Behn makes clever use of her drama,
so that we see the interplay between the breach of the private and the exposure
to the public, all through the character of Baliardo. In the end, she does show
that all of this hiding and revealing that is taking place is in essence
meaningless, for Baliardo believes he is only seeing people on the moon and the
constellations. Behn turns the entire play into an empty farce by the end, a
resplendent pageantry, yet still a farce.
Northanger Abbey: The Secret Chamber and the
Darkness
Moving more than one hundred years into the future, we see a
different sort of voyeurism within Austen’s novel. The private is emphasized
even more within Austen’s narrative to the point where a sort of tyrannical
disavowal of agency occurs concerning Catherine. From Behn to Austen, we go
from a comic drama of exposure to a Gothic parody of the evil that lurks within
ancient architectural space. In this case, a young woman is seen as a voyeur.
She is also using story and narrative fantasy to encourage her irrational
thinking by needing desperately to enter the dead Mrs. Tilney’s bedchamber. One
could say it was merely her curiosity that encouraged this, but we could look further
to see that it was the sublime. Catherine is attracted to the horror. It brings
her pleasure. Again, a character is disrupting space to breach privacy. This
time the privacy of a dead woman is at stake and the family’s attempts to
protect her are seen attempts to cover up something by Catherine.
If we focus on the accusations of
Henry Tilney towards Catherine, we can see that he is following the Kantian
principles of Enlightenment thinking:
“What have you been judging from? Remember the country and
the age in which we live in. Remember that we are English, that we are
Christians. Consult your own understanding your own sense of probable, your own
observation of what is passing around you.” (Austen 204)
What is most ironic here is that it is Henry who isn’t
observing what is happening around him, not Catherine. It is Catherine who
spends all her time observing her surroundings. It could be that this is what
she is best a and her curiosity leads her to explore and investigate what she
needed to explore in order to come to the “right” conclusions. Although, in the
end, what mattered was that Catherine disobeyed the General, Miss Tilney, and
Henry when she was told not to explore that part of the abbey. Catherine did
not obey the authority, so she is the one to blame for her inability to reason,
which of course is problematized by the end of the novel. Like Behn’s play,
Austen’s novel is meant to educate the reader, as Henry Tilney educates
Catherine in the use of irony. Doesn’t matter that Tilney is actually fooled by
irony in the end, he still teaches her how not to see the world in such a
literal, straightforward manner throughout the novel. As Terry Castle has
written: Austen is using Northanger Abbey as “an instrument of the
Enlightenment” (Schaub 1), the question in the end is: Why does Austen use the
Gothic genre the way she does in her own narrative? Yes, it is a parody, but it
is also instructional and without the information coming from the Gothic
elements we would not be instructed at all. Both Henry and Catherine need to
learn from each other, and it is the blaming of Catherine and her immediate
removal from the abbey that shows that her transgressions have not been allowed
due to her marginalization and General Tilney’s inability to get past this
blame. Henry learns through Catherine’s suffering and being cast aside, just
like what would happen in a Gothic novel. The reader would learn second hand
through the characters.
Is Austen
saying that obeying authority is problematic when it comes to reason? Austen
seems to be saying that authority isn’t always right, so it is better to trust
your own judgment and in essence your own intuition. Even figures of authority
who you do trust could be deceived themselves. She could also be saying that women especially
need not be afraid to trust themselves and what they are feeling or seeing.
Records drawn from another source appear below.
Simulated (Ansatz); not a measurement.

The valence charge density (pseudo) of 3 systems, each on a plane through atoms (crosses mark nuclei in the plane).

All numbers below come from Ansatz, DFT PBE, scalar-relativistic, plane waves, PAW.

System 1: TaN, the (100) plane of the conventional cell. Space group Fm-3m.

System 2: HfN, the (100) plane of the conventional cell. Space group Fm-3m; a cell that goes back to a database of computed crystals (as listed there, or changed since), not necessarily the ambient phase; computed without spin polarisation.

That is the subtext that is running through the entire novel. When she was
asked to go driving with Mr. Thorpe, she should have trusted herself. When she
tells Miss Thorpe that they should be more careful, she should have trusted
herself that Miss Thorpe’s naivete may get them into trouble. When she
questioned Henry about whether he should be courting a girl without money, she
should have trusted herself. In the end though, it all worked out for the
couple, as Austen novels tend to do, but we cannot deny that Austen had been
schooling us all along through Gothic conventions. It is the Gothic convention
and fear or terror that signal our bodies and minds that we are in danger, even
when that danger is fictional at source. It is not always within the light do
we find the truth. Sometimes we need to brave the darkness in order to find our
way through in our imagination.
Paul
Morrison has argued convincingly that it is the ideology of the Heimlich
that Henry is calling forth in his speech, and it is apparent that what is at
stake here in this novel is not the comfort of Enlightenment thought, but a
combination of both the light of the contemporary English combined with the
carceral economies and dark spaces of the Gothic. Morrison writes,
“I
shall argue for the presence of an “unheimlich” movement, both within Northanger
Abbey and between Northanger Abbey and The Mysteries of Udolpho, subversive
of the oppositions here/there, now/then, light/dark, open/closed, the various
binarisms that structure his celebration of a “country like this.” (Morrison 2)
If we examine what is present within the text and what is
not present and missing, we could get closer to why Tilney’s authority within
his speech is both flawed and incomplete. The abbey itself is a product of the
past. The abbey is a symbol of past authority. The abbey itself has combined
what he speaks of as “English” but it is covered by darkness and illusion. What
is problematized in this novel is that idea that not everything should be or
can be en-light-ened. In order to see the light, you need the darkness.
Modernism disrupts this line of thought by showing us that there is chaos and by
attempting a containment of this dark unpredictability, you have already lost
the battle.
“What
grows in the garden is always a small, consciously selected sample on what might
be grown there…An Enlightenment in the social improvement of man became, by
degrees, a belief in the perfectibility of social order.” (Scott 92-93)
James Scott argues that social engineering seems at odds
with our experience of modernity. The world being in flux and at the point of
potential profound, vast change is not conducive to the solid structure called
for in Enlightenment principles. Henry wishes for a world that is easy to
quantify and delineate because it gives him a sense of stability and that we
can rely on this social order to not contain corruption. Catherine knows better,
and to her and to James Scott, managing society and expecting to act by this
construct “seems rather like trying to manage a whirlwind.” (Scott 93)
Catherine embraces the chaos and uncertainty, welcoming sublime terror with
open arms and even searches it out.
In the
end though, she is blamed for transgressing the boundaries of the abbey: its
dark halls, its hidden secrets, its ability to cover up fault and tyranny.
Catherine knows and understands this potential. The question is: why does no
one else spot it? It may have something to do with her being an outsider and
borderline unremarkable: Catherine was not a heroine, not neglected, not poor,
nor handsome, does not have a rich, neglected father, her father never locked
up his daughters, her mother did not have a poor constitution, not beautiful or
gifted in a physical sense, she didn’t play with girl’s things, did not gather
flowers, played with boys chiefly for pleasure and mischief, and she was
occasionally stupid. She wasn’t formed to be a Gothic heroine. So, putting her
into a Gothic abbey shouldn’t put her in danger, or should it? This is where it
gets muddled and tricky. The danger lies not within the history of the abbey,
but it’s present. They are all “still” within the abbey, living and dying,
working, socializing, eating, and drinking. What makes a difference is this
Enlightenment thought that pervades its corridors, which does not allow for the
darkness to escape.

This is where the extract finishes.